Last Thursday, the UK’s Labour Party published a plan for re-nationalising Britain’s energy networks, buying them back from private investors at below-market prices. £1 billion was wiped off the value of the National Grid overnight in response to the news. Labour claims the move is necessary in order to deliver better value for the public, accelerate and co-ordinate investments in renewable and low carbon energy, provide democratic control over nationally strategic infrastructure and ensure de-centralisation occurs equitably.

“Since Thatcher’s wave of privatisations, energy network companies have been able to post huge profit margins, overcharging customers to the order of billions of pounds, and failing to invest properly in infrastructure needed to accommodate the transition to renewable energy.

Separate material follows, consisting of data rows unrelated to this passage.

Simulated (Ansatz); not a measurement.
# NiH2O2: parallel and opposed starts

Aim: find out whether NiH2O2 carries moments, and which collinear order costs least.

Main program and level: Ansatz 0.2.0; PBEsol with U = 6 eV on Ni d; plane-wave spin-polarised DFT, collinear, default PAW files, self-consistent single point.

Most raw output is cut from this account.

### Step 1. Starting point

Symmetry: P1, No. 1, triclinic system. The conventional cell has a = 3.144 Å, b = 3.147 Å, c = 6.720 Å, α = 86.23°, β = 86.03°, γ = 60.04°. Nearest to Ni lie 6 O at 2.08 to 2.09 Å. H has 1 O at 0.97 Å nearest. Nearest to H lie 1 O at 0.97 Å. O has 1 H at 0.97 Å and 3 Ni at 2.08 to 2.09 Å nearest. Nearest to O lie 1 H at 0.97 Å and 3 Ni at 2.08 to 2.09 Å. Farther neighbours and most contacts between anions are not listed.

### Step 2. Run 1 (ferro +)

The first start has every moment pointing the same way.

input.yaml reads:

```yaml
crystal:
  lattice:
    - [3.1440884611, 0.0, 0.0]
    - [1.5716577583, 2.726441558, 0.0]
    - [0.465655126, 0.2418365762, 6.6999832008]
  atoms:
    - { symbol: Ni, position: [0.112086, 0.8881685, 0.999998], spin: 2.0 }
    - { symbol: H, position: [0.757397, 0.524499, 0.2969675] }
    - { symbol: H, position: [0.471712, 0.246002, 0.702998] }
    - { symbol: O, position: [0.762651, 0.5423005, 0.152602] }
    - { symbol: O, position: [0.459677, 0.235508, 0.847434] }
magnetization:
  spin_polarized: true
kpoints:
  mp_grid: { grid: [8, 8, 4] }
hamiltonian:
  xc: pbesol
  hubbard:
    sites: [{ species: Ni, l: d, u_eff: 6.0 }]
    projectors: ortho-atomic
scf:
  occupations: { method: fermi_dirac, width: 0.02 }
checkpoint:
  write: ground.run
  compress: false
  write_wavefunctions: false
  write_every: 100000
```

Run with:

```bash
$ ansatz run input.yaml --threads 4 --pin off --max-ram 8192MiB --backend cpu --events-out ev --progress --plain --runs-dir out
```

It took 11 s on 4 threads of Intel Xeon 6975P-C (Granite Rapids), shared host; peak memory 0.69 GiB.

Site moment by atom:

Though it is possible to identify specific regulatory failings, the truth is that the current system, in which natural monopolies are run for private profit, puts regulators and, by extension the public, at a structural disadvantage. Gaming and profiteering are not remediable glitches with the current system – they are intrinsic too it. Given the challenges facing the energy system, the status quo is no longer tenable,”
– Rebecca Long Bailey, Shadow Business Secretary

What is Labour proposing?

Labour is proposing to bring the gas and electricity transmission and distribution networks into public ownership, in order to create a National Energy Agency (“NEA”) to run the high voltage transmission system, and Regional Energy Agencies (“REAs”) that would own and operate the local gas and electricity networks. There would also be Municipal Energy Agencies owning and operating local distribution and supply, devolved from the REA, and Local Energy Communities developing local renewables and operating microgrids.

The NEA would also regulate the system and set regional de-carbonisation targets, while the REAs would be responsible for meeting those targets for de-carbonising heat and electricity, as well as taking responsibility for fuel poverty (although it is unclear how that would work in relation to energy suppliers which are not in the scope of this proposal).

Labour also plans to take ownership of the UK side of the gas and electricity interconnectors with other countries.

re-nationalisation of energy

Labour intends to use the same legal structure for bringing these assets into public ownership as was used in the nationalisations that occurred after the Second World War and that of Northern Rock – an Act of Parliament with a two-step process:

  1. Transfer of assets to public ownership;
  2. Issuance of government bonds to compensate former owners.

Labour claims that under UK law, the level of compensation would be decided by Parliament, and that Parliament “may seek to make deductions for compensation on the basis of: pension fund deficits; asset stripping since privatisation; stranded assets; the state of repair of assets; and state subsidies given to the energy companies since privatisation.” In other words, the government would seek to pay less than the market value for the shares it acquires.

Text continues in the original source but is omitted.